Shares of Agora, a China and U.S.-based “real-time engagement” API company, soared today after it went public.

Yesterday Agora priced 17.5 million shares at $20 apiece, up from its target range of $16 to $18 per share. The firm raised $350 in its debut, or around 10 times its Q1 2020 revenue and is now amply capitalized and has runway for effectively forever, given its modest cash consumption as an ongoing concern.

But while the debut was a success, seeing Agora’s share price rise as quickly as it did was not universally popular. Regular critic of the traditional IPO process Bill Gurley — a venture capitalist, so someone with a stake in this particular gambit — weighed in:

Pretty amazing that there is a financial exercise on this planet involving hundreds of millions of dollars where its OK to not even get to 50% of the actual end result. The process is so rigged/broken at this point. They missed by more than the original guess. #marketpricing pic.twitter.com/MqmmYRw3ZM

Bill Gurley (@bgurley) June 26, 2020

Let me translate. Gurley is irked — rightly, to at least some degree — that as Agora opened at $45 per share, the company’s IPO was awfully priced. By that we mean that the company should have sold its IPO shares not at $20, but at $45, the value at which the market quickly repriced them.

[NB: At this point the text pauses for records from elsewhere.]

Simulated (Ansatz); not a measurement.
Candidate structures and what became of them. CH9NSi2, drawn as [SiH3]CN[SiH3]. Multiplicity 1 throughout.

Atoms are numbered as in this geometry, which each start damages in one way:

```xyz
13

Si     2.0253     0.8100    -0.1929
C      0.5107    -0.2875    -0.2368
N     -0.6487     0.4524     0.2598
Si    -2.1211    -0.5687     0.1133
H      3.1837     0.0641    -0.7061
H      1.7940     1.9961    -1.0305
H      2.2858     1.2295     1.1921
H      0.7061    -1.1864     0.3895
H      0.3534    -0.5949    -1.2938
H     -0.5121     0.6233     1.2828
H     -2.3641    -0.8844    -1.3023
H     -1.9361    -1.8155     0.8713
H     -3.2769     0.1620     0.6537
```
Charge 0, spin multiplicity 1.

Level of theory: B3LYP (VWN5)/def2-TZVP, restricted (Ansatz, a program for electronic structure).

As $45 is more than twice $20, its bankers “missed by more than [their] original guess.” Given the number of shares the company sold, the mis-pricing could be worth up to $437.5 million!

There’s merit to this argument, but it’s not as complete a slam dunk as it might appear. Chat with CEOs of public companies and they will tell you about how important it is to have steady, stable, long-term shareholders of their equity. Those you might, say, meet on a roadshow and get to invest in your IPO shares.

Those groups — the long-term investors that tech folks claim to love so dearly — are likely a bit more price conscious than the momentum traders eager to find upside in recent debuts. That is, folks more likely to hold onto shares for a shorter period of time.

So, if you want long-term shareholders, you may have to price you IPO under the price the market may initially bear once trading begins.

 

Still, holy shit $20 per share is not close to $45. Gurley has a point.

The future

Change may be coming. The Agora news rotates back to what the NYSE, an American exchange, is doing. Namely trying to come up with a way to let companies direct list (to just start trading, sans pricing or raising new capital), and raise capital. This gets rid of the issues that Gurley highlighted above. At least in theory.

Obviously, if that model becomes possible and long-term investors are willing to pay for shares in a slightly different manner, the new method will be far superior than the old for companies that are great. What sort of companies get burned from first-day pops the most? I reckon it’s the most attractive, or hyped companies.

The companies that would make the most attractive IPOs would use the new method, leaving — what? The detritus to go out the old-fashioned way? Signaling issues abound!

Anyway, it was a zany first day for Agora.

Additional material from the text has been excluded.